# What is an op-amp's differential input impedance?

I've heard of differential voltages, but the concept of a differential impedance is new to me.

Suppose we are trying to calculate/derive the differential input impedance of the following difference amplifier:

Then what would that mean and how would we go about that?

Pages such as this give information about the impedance seen at the inverting and non inverting inputs to the op-amp but they make no mention of the differential impedance, which leaves me stuck looking for answers. This post is very similar and gives us the answer R1 + R2 (which in our case is really R1 + R3), but there is no explanation of how we arise at that result, and this is where 'im stuck.

Thank you for any help and have a nice day.

The differential input impedance is R1 + R3.

That is because the op-amp actively makes sure via the feedback R2 that both V+ and V- nodes at the op-amp have identical voltages.

Therefore, as V1 terminates via R1 into voltage V-, and as V2 terminates via R3 into voltage V+, and as V+ and V- are identical voltages, there will be V1-V2 over the sum of resistors R1 and R3, and that is the differential impedance.

As an example, let's use the circuit to measure say a 3V battery. One battery terminal, say the positive, is connected to V1, and the other battery terminal, the negative, is connected to V2.

As the battery is a completely floating voltage supply, i.e. it shares no common reference with the supplies of the op-amp or the ground symbol, the measured battery voltage is completely differential.

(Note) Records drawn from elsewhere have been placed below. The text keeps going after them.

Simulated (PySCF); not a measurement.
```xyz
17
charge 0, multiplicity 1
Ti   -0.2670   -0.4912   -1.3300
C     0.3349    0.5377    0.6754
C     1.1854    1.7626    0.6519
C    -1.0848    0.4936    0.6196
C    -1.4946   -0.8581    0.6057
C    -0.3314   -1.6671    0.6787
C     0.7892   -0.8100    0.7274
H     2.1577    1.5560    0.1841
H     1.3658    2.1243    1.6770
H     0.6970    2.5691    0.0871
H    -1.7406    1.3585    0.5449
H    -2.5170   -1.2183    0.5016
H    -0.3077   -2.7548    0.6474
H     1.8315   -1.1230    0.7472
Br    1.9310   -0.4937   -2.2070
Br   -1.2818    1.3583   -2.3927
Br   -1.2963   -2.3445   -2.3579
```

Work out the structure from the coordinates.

So, V1-V2 is the battery voltage, 3V. Again, op-amp keeps V+ and V- equal, no matter what V+ and V- are. So there is definitely a 3V drop over resistors R1 + R3 only. Thus, what voltage there is at V+ is, and thus what is the current through R4, has no role in the differential impedance at all.

• Ok that's making more sense. My question now is that why isnt the resistor R4 coming into play at all? It divides the voltage supplied by V2 so it would indicate the presence of R4 has some impact on the voltage seen at V+, so why isnt it part of the differential input impedance? Commented Apr 6, 2021 at 19:05
• Good question. I will edit it into my answer. Commented Apr 6, 2021 at 19:07
• Thank you for the update, makes sense now. Commented Apr 6, 2021 at 19:33
• My understanding of "input impedance" is how much impedance the voltage source expects to experience from going into and eventually exiting the circuit, and it is calculated by looking at the load and calculating the resistance across the open terminals that send the input in and vomit the ground out. Is my understanding of this incorrect? Because I'm not sure how my understanding of input impedance relates to this answer. Commented Dec 14, 2023 at 16:06
• @HFOrangefish I am not able to understand your explanation. Differential input impedance is simply the ratio of input voltage divided by input current, if you for example stick a 9V battery there. Commented Dec 14, 2023 at 17:34

For common mode impedance balance reasons R1 and R3 should be the same value (call it R): -

And, given that both inputs are resistively terminated at the same voltage (Vx), due to op-amp action and negative feedback, the differential impedance is 2R.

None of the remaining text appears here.